When Life Gives You Olives
January 6, 2006
Young Palestinian women like Khuloud hope that learning how to make and sell soap will eventually help them launch their own business ventures. Photo: Adel Saba'neh/Mercy Corps
Khuloud Qassem used to think that making soap from olive oil required complex chemical compounds and snazzy technology.
Now, after taking part in each step of the production process, she knows better. Under the watchful eye of an agricultural engineer, Khuloud learned how to make the soap herself. She also learned how to bottle olive oil and how to package herbs such as sage, thyme and chamomile. Perhaps most importantly, she learned what it takes to sell all these goods in local and foreign markets.
Khuloud was one of 20 young women from the West Bank taking part in a Mercy Corps-supported project designed to nurture the entrepreneurial skills of young women, who represent the largest share of the region's unemployed. These residents of rural, olive-farming communities are learning how to produce and promote value-added products such as soap and cooking oil. Someday, organizers hope, this experience will help them lead their own imaginative enterprises.
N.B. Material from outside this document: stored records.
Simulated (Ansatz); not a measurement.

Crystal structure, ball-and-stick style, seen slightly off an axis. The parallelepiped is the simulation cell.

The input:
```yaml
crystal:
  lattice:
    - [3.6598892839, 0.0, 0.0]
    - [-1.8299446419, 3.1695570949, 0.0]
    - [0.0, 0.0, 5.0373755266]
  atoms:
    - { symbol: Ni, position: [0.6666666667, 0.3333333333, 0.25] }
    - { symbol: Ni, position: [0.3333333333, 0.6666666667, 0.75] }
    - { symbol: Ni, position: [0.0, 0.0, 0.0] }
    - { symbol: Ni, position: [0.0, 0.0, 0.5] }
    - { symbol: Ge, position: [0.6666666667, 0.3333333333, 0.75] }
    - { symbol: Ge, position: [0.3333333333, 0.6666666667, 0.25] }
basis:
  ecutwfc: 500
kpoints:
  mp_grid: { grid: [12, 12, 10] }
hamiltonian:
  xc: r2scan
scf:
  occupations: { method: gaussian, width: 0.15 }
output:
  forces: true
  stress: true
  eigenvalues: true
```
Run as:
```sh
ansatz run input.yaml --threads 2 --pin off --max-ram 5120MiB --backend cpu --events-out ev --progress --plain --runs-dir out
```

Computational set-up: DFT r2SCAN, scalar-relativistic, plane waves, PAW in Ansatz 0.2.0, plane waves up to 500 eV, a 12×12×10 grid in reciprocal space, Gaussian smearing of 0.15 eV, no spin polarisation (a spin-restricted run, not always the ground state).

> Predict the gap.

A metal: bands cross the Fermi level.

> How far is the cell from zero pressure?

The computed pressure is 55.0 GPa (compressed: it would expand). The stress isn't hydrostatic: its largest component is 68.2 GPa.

"This project," says Khuloud, "has given us the opportunity to move from stagnant ideas and dependency to creative mobility."
Small-scale economic initiatives may be the most promising option for job-seeking youth in the West Bank, where estimates of the unemployment rate range from 25 to 30 percent. And olive trees, an icon of the region, could provide the perfect products. The Palestinian territories are home to the equivalent of 200,000 football fields worth of olive trees, which provide fruits, cooking oil, moisturizing soap and wood for traditional carvings.
Mercy Corps is trying to give rural youth, especially women, more opportunities to engage in these industries. Since May 2005, it has supported the Sharek Youth Forum, a respected local organization devoted to inspiring the next generation of community leaders. Their "Ghosoon" project aims to transform once-isolated women into savvy makers and marketers of upscale olive-oil products.
Ghosoon is supported by Mercy Corps' Phoenix Fund, which finances innovative economic-development projects developed by local entrepreneurs. Mercy Corps' field offices administer the fund's grants.
In the first stage of the project, 20 women from the outskirts of Ramallah spent 10 days learning how to make olive-oil soap. After another 40 hours of classroom work, they had learned how to market the soap as well as other olive-tree products, such as cooking oil and herbs. Soon, they became stakeholders in a newly created line of olive-oil products that is landing prime shelf space in the West Bank and beyond.
Already, four hotels have signed on to carry the women's soap in their guest rooms. Several supermarkets feature standalone displays of Ghosoon products. The products have been shown at trade shows in Italy, France, and most recently Kuwait, where Sharek members brought 500 pieces of soap, 700 olive oil bottles and 2,200 pounds of packaged, dried herbs to the large Al-Bayt al-Falastini exhibition.
More young women are being brought into the project through training sessions in Jenin, Nabulus and villages around Ramallah. If their experience is anything like that of the first graduating class, they will leave with broadened horizons and more confidence in their own business acumen.
"Now we think, as a group of young women, of approaching institutions that provide loans or grants for small-scale projects in order to obtain support in setting up our own project," says Kifaya Sa'id, one of the original 20 participants. "We are further encouraged by the support and positive attitude on part of our families toward this program, who share our dreams of setting up an actual project that can realize some of our aspirations."